4 DECEMBER 1971, Page 19

Bookend

Two weeks ago, this column noticed with regret that Dylan Thomas's famous Boat House at Laugharne was on the point of falling into the sea, and that even the hideous Welsh teapots which Dylan's mother used to collect, have been removed. This lachrymose information was obviously too much for Caitlin Thomas, Dylan's widow. She has now arranged for all the furniture to be taken back.

This is not quite the fine and generous gesture it might appear. Originally widow Caitlin wanted to auction off the furniture, but her solicitors, the ineffable Rubinstein and Nash, persuaded her to let them move it all out to a depository in Redhill so that it could be guaranteed ' authentic ' if the Boat House were sold for a large sum for publicity purposes. Then things started to go wrong. The Boat House couldn't be sold; the furniture stored in the Redhill depository became an embarrassment to everyone; and when Rubinstein and Nash tried to sell it off, they were prevented from doing so by the trustees.

You might think their best policy now would be to put a brave face on it and publicise their contribution to the cultural heritage of the Welsh people. Far from it. "In view of the continuing interest in Dylan Thomas," they write to the caretaker, "we must stress that no one other than the police and yourself should know that the furniture is being returned on 29th November to the Boat House."

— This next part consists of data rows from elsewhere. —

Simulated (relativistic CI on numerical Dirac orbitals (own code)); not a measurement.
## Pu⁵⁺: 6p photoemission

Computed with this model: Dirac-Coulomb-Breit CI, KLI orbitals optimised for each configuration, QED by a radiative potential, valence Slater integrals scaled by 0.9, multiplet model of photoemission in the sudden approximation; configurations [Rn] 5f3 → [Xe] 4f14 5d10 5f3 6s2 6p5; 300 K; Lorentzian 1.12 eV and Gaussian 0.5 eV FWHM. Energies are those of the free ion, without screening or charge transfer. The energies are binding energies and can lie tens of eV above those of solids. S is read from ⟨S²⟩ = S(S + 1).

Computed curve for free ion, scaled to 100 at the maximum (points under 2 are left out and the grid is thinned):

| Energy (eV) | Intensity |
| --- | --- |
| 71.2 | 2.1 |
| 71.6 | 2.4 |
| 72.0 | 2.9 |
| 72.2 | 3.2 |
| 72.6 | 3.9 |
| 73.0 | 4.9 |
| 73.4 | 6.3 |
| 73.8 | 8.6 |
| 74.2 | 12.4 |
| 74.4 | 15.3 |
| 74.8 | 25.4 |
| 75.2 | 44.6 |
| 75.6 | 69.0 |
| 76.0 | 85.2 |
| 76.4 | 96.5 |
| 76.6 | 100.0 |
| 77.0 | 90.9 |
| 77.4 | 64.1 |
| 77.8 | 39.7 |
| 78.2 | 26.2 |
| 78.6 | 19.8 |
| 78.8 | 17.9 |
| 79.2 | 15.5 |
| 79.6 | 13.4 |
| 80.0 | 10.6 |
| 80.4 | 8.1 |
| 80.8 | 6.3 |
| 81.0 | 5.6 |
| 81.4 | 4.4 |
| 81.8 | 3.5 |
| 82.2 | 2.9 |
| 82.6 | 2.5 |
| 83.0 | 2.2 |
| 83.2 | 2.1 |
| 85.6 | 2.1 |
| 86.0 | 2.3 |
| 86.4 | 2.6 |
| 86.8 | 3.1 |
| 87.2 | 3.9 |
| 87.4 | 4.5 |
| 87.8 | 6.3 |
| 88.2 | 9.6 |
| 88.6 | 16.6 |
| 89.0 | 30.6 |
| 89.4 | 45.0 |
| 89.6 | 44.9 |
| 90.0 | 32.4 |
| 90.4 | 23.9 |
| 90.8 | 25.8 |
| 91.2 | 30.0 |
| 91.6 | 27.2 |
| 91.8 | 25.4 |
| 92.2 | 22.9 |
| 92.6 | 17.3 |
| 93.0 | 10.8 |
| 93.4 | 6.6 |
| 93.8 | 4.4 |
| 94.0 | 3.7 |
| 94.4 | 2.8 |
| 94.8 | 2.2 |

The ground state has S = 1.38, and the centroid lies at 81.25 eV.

Double life • "Why on earth do publishers write such rubbish?" asks Auberon Waugh in the book pages this week. He is referring to the publisher's blurb for Giles Gordon's new novel The Umbrella Man, whereby hangs a tale. Gordon is a director of Gollancz, who recently published Flats by Rudolph Wurlitzer, which Gordon thinks is a masterpiece. Stephen Wall in the Observer and David Haworth in the New Statesman reviewed Flats and The Umbrella Man together. They praised Gordon's novel, and damned the blurb for Flats. Giles Gordon, it appears, wrote Wurlitzer's blurb and also the blurb for his own novel, of which Auberon Waugh says, "it is not nearly as bad as the publishers make out."

Scotch-straight

Whatever Dr Johnson said about the Scotch, it is still a usage which causes a lot of trouble. Anthony Powell was complaining the other day that every time he wrote ' Scotch ' on his manuscript, it was changed by a diplomatic editor into ' Scots ' or possibly 'Scottish.' Matters had come to such a pass that he was thinking of changing his publishers. He should adopt the ruse of A. J. P. Taylor who carefully protected his use of ' Scotch ' in his Oxford History by writing about it in a Gibbonesque footnote on the first page of the Introduction — "Some inhabitants of Scotland now call themselves ' Scots ' and their affairs Scottish.' They are entitled to do so. The English word for both is 'Scotch,' just as we call les frangais the French."